EIA expects strong crude oil production growth, primarily concentrated in the Bakken, Eagle Ford, and Permian regions, continuing through 2015. Forecast production increases from an estimated 7.5 million bbl/d in 2013 to 8.4 million bbl/d in 2014 and 9.2 million bbl/d in 2015. The highest historical annual average U.S. production level was 9.6 million bbl/d in 1970.
Crude oil production from the Bakken formation in North Dakota and Montana averaged 0.9 million bbl/d in 2013. While production briefly reached 1.0 million bbl/d in November 2013, logistical issues resulting from winter storms caused production to decline in December. Bakken production is expected to return to 1.0 million bbl/d in the first quarter of 2014. Production in the Eagle Ford formation in South Texas averaged 1.1 million bbl/d in 2013, reaching an estimated 1.3 million bbl/d in December 2013.

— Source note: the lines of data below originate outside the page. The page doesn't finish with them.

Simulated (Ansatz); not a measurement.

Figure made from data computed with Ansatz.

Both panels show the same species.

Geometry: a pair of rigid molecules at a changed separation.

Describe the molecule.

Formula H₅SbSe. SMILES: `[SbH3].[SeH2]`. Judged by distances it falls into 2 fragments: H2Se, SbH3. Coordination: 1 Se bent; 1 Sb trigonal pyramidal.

U.S. federal Gulf of Mexico (GOM) crude oil production averaged 1.3 million bbl/d in 2013, down slightly from 2012. EIA forecasts 1.4 million bbl/d of GOM crude oil production in 2014 and 1.6 million bbl/d in 2015. Production growth in 2014 comes from eight projects expected to come on line: Jack, St. Malo, Entrada, Big Foot, Tubular Bells, Atlantis Phase 2, Hadrian South, and Lucius. Further production growth in 2015 comes from an additional 10 projects: Axe, Cardamom Deep, Dalmatian, Deimos South, Kodiak, Pony, Samurai, West Boreas, Winter, and Mars B.
As domestic production of crude oil continues to increase, U.S. refiners have announced expansions to process more light crude oil. Marathon and Kinder Morgan have announced plans to build condensate splitters in 2014 and 2015 to process production from the Utica and Eagle Ford formations. Small topping refineries are being built in North Dakota to process Bakken crude, and Valero is expanding its Gulf Coast refining capacity. Projected crude oil inputs to refineries increase from 15.31 million bbl/d in 2013 to 15.52 million bbl/d in 2014 and rise further to 15.61 in 2015, surpassing the previous high of 15.48 million bbl/d in 2004.
The growth in domestic production has contributed to a significant decline in petroleum imports. The share of total U.S. liquid fuels consumption met by net imports peaked at more than 60% in 2005 and fell to an average of 33% in 2013. EIA expects the net import share to decline to 25% in 2015, which would be the lowest level since 1971.
U.S. Petroleum Product Prices
Led by falling crude oil prices, the projected U.S. annual average regular gasoline retail price, which fell from $3.63/gal in 2012 to an average of $3.51/gal in 2013, will continue to fall to $3.45/gal in 2014 and $3.37 in 2015. Diesel fuel prices, which averaged $3.92/gal in 2013, are projected to average $3.85/gal in 2014 and $3.78/gal in 2015.